@mhagain Do you have any control access to this, to ensure that a function using a portion of the scratch buffer won't get corrupted by calling another function which decides to use it?
Or is it only used when interacting with external API's that require such space?
Not answering for mhagain, but I'll butt in with my experiences
When I worked on PS2, we put almost
everything into stack based scratch buffers (mark&release / stack allocators) -- these kinds of allocators outperform almost every other option (
allocation is basically just a "+=").
To manage them, allocations were added to a stack, and the only way to release anything was to clear the
entire stack. As primitive as it sounds, once you start using such a system, it can be quite easy and powerful.

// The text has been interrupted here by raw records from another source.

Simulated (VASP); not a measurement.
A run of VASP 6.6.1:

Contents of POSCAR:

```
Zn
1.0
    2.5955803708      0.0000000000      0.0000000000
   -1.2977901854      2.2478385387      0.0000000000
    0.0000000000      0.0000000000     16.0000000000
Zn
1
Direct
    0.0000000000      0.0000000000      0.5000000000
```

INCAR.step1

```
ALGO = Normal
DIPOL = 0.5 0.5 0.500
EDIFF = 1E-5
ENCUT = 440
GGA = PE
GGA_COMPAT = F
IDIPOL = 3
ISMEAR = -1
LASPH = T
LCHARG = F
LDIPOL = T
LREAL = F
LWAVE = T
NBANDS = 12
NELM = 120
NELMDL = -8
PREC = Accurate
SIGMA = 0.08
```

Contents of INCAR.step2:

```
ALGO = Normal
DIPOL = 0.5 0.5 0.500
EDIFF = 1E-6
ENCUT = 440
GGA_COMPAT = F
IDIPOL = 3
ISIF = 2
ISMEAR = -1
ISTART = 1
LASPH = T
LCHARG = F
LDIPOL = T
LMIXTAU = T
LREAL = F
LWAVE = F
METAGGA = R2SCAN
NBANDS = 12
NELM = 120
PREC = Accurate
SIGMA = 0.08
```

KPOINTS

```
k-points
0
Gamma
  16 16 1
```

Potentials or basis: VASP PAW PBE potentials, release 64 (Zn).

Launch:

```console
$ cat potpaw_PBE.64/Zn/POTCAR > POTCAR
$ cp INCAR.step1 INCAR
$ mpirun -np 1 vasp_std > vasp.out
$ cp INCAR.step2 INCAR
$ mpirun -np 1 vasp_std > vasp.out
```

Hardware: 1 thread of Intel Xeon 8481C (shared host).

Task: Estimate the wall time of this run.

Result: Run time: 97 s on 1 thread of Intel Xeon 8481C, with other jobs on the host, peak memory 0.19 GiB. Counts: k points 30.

We had several different stacks with different lifetimes, e.g. there might be one with no guarantees (
use/clear as a static scratch space), one for per-frame temporaries, and others associated to geographical areas of the game (which would be cleared/initialized by the world-streaming system).
In my current engine, I use something similar to
Dice's scope-stacks to manage all engine allocations (
global new/malloc type allocations are banned - you must specify from where you are obtaining your memory); the concepts presented by Dice allow you to reconcile such a simple allocator with C++ features (constructors/destructors) and manage lifetimes in a sensible and predictable way (
with much more flexibility than the above ps2 anecdote).
If you need some scratch-space in a function, you can create a local "allocation scope", and allocate (
quick "+=") whatever data you want from it. When the function returns, the local "allocation scope" variable goes out of scope and unwinds the stack-allocator back to where it was before the function began (
and if necessary, calls any required destructors).
Having used this allocation strategy for a while, I feel the same joy as I did when first discovering RAII for the first time -- it's an amazingly simple idea with major power that greatly simplifies my code and reduces memory related bugs.
Unfortunately the gameplay code (
i.e. the Lua VM) still makes heavy use of a general purpose allocator like malloc (
thousands of dynamic allocations per frame), though it's still not really a bottleneck.